The Norwegian government has been urging oil and gas companies to boost exploration in remote Arctic regions as it seeks to strengthen its position as the EU’s largest gas supplier, CNBC reported on Monday.
However, the push has elicited discontent from environmentalists, who see the country’s actions as antithetical to the pursuit of green policies.
Norway, which is not an EU member state, has become the bloc’s largest supplier of natural gas after Russia reduced exports due to sanctions. As a result, the nation’s energy industry has generated record income as prices soared.
According to the report, it is now seeking to maintain the continent’s energy security by exploring the Barents Sea for additional resources.
The government earlier announced plans to offer energy firms a record number of oil and gas exploration blocks in the Arctic “to explore all economic oil and gas resources within the available areas, including in the Barents Sea.”
Norway’s Petroleum and Energy Minister Terje Aasland reportedly said late last month that the industry should “leave no stone unturned” in its pursuit of new hydrocarbon discoveries.

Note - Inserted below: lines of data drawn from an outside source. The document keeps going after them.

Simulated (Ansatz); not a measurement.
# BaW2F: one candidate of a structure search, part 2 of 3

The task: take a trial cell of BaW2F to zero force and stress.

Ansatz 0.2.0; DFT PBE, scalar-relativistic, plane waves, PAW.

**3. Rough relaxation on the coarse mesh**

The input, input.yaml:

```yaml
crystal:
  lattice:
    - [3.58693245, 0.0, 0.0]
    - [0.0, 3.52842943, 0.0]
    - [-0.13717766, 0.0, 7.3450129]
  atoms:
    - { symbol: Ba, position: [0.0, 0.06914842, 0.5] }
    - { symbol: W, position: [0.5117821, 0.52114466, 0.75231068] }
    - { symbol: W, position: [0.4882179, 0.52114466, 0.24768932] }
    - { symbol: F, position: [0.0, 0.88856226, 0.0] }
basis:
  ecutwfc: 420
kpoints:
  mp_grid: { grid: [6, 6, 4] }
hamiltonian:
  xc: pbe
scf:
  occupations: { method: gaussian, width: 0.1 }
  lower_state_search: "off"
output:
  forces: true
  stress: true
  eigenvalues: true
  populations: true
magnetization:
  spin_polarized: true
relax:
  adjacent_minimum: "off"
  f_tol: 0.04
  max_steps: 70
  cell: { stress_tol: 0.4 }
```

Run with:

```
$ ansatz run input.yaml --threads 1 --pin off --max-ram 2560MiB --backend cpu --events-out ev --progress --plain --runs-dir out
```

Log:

A spokesperson for energy giant Equinor told CNBC that the company hoped to see “new attractive acreage in the Barents Sea” as they “want to explore more.”
Meanwhile, environmental campaigners at Friends of the Earth Norway, WWF-Norway, and Greenpeace Norway have described the country’s lobbying for continued oil and gas expansion as “embarrassing,” “extremely reckless” and “a middle finger to the Paris Agreement.”
The head of Greenpeace Norway, Frode Pleym, told CNBC that “oil drilling in the Arctic is like pouring gasoline on a fire.”
“Both Norway and the oil corporations need to stop cynically exploiting Russia’s war in Ukraine,” Pleym reportedly said. “The aggressive and greedy oil policy of Norway does not only consolidate Oslo’s position as a top energy supplier to Europe, it locks a whole continent into future dependency on fossil fuels. The alternative to oil and gas is not more oil and gas, it is more energy efficiency and renewable energy,” he argued.
Truls Gulowsen, leader of Friends of the Earth Norway, noted that it can take around 15 years to go from exploration to production.
“Norway is making a huge profit off energy prices in Europe and few countries have such a strong basis to lead on climate policy,” Gulowsen told CNBC.
Norway has pumped oil and gas from its continental shelf for more than 50 years. Roughly two-thirds of the country's undiscovered oil resources are estimated to lie off its northern coast in the Arctic’s Barents Sea.